Monday, August 17, 2015

5 Habits to Avoid When Writing Narrative

Narrative is the dish you serve your story on. Without it, you'd just have a mess all over the floor. It's where that ever elusive voice comes through. It's where the story happens.

I've been critiquing a lot of work lately, between a summer swap marathon and pre-PitchWars, and I've seen some patterns in fellow writers' narration (and my own) that can, unfortunately, disengage readers.


1. The Info-Dump

This often shows up at the beginning of the story. Long, long paragraphs of backstory and information that you could probably cut and instead spoonfeed through the narrative as you go along.

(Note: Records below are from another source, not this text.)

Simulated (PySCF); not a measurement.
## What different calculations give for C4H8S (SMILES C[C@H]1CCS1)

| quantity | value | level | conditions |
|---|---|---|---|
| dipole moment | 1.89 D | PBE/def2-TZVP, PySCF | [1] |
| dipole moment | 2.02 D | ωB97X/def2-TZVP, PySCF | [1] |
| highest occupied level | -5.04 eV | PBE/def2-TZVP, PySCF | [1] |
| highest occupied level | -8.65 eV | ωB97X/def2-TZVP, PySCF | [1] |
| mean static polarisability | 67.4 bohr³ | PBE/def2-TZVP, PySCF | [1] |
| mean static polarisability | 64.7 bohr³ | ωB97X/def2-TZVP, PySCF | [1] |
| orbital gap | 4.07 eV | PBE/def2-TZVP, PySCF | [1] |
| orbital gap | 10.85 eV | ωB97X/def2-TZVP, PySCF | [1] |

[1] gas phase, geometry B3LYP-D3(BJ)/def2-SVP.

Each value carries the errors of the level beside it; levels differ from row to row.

Never info dump if you can help it. While you understand perfectly all the information you're conveying on the page, you have the entire story in your head, and your readers do not. It's usually too much for them to process, and more oft than not they'd rather just get to the story.


2. Looooooong paragraphs

Anyone who has had me crit their work has no doubt got my comments on this. I'm a full supporter of white space, especially when it comes to kidlit and YA. Having a page full of big blocks of text is hard to read through.

There's no rule about this, but my own personal rule of thumb is to have at LEAST five paragraphs per page, with no paragraph longer than five lines, including dialogue as individual paragraphs. I don't always follow through on this, but the point still stands. Take full advantage of white space. It sounds crazy, but emptiness on the page actually makes the text more engaging. It frees up the reader's vision and lends itself to a faster read.


3. Imitating another author


This one is common among newer writers. I know, I love Tolkien/Lewis/Enter Famous Author Here too, but the whole point of publishing is to get your personal voice out there. When you write, write like you. Find your own voice.


4. Listing action

Look at your action sections in your narrative. If you can add "and then" in front of every sentence, you're listing action. "And then he lifted his sword. And then he crashed it down. And then..." etc.

This leads to clunky and disengaging writing.


5. Head Hopping

My critique partners will tell you I'm guilty of this one, and I am, but head hopping is a prevalent narrative fault. What is head hopping? It's not the same thing as multiple Point of View, when different characters tell the story in alternating chapters, but rather it's when you try to have multi-POV in the same scene/paragraph/sentence.

Head hopping goes like this: "Mary liked the pizza. Harold didn't like the pizza." You switch us from one character's head to the next. Keep everything in one character's perspective: "Mary liked the pizza. By the grimace on Harold's face, she could tell he didn't."



So there you go! There's many more pitfalls to avoid, which I may touch on in a sequel post, but don't get discouraged! Sometimes writing feels like a bunch of do nots, when in reality it's an art, and art is a place to break the creative rules. However, there are some standards that are good to follow for the benefit of your readers.




1 comment:

  1. I find that a great way to avoid both certain kinds of info dumps and action lists is to mix the "description" in with the "action".